Almost a quarter of a million children don't have a permanent home in England due to a shortage of social housing. Families are therefore forced to improvise and instead are living in unfit accommodation like disused office blocks, shipping containers and, if they're lucky, bed-and-breakfasts.
The Children's Commissioner, Anne Longfield OBE, published a report which "shines a light" on the "disruptive and frightening impact on their lives". She has dubbed the situation a "scandal" while children’s charities have described such accommodation as "poky, dangerous conditions which belong in a Dickensian novel".
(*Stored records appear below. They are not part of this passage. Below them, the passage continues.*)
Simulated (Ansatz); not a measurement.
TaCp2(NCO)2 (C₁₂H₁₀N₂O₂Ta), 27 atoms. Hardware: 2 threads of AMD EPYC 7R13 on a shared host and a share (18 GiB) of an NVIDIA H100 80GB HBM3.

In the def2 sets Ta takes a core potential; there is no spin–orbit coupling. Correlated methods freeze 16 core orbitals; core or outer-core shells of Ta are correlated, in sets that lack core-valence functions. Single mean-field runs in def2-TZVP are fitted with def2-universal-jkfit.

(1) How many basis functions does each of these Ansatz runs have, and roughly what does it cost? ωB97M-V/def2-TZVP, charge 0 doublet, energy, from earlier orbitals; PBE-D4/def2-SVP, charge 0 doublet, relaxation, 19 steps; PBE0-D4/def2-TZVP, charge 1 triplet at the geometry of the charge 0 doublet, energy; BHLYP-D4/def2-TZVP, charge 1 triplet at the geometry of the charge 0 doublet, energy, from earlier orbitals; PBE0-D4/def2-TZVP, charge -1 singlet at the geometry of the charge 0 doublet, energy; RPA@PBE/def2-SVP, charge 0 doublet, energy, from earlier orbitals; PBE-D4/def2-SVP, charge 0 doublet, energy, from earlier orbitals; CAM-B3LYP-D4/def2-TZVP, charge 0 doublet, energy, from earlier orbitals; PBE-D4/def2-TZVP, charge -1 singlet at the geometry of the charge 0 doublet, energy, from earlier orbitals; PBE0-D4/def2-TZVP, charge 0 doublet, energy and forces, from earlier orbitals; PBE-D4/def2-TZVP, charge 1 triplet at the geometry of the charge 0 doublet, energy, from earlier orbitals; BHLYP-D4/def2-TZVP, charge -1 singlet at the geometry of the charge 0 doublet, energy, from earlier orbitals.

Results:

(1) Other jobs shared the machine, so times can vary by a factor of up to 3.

The report, entitled 'Bleak Houses: Tackling the crisis of family homelessness in England', estimates that there could be more than 210,000 homeless children in England. Of them, 124,000 are officially homeless and living in temporary accommodation, with around 90,000 children living in 'sofa-surfing' families.
However, the total figure is likely to be higher due to a lack of data on the number of children placed in temporary accommodation by children's services.
The Children's Commissioner said: "Something has gone very wrong with our housing system when children are growing up in B&Bs, shipping containers and old office blocks. Children have told us of the disruptive and at times frightening impact this can have on their lives."
The Children’s commissioner also expressed concerns about B&Bs being used as temporary accommodation, and creating "intimidating and potentially unsafe environments" for children.
The bathrooms are often shared with other residents and vulnerable adults, including those with mental health or drug abuse problems.
Of the 2,420 families known to be living in B&Bs in December 2018, a third had been there for more than six weeks - despite this being unlawful.
Furthermore, in 2017, around two in five children in temporary accommodation had been there for at least six months, and around one in 20 - an estimated 6,000 children - had been there for at least a year.
Almudena Lara, Head of Policy and Public Affairs at NSPCC, said that the data exposes the "awful impact on children when they are forced to live in such unsafe places."
"Homelessness has terrible consequences on a child's mental and emotional state, and families should not have to endure such a punishing way of life."
At Giving World we help these families in crisis by providing life essentials, like warm winter coats and new bedding, as well as children's Christmas packages.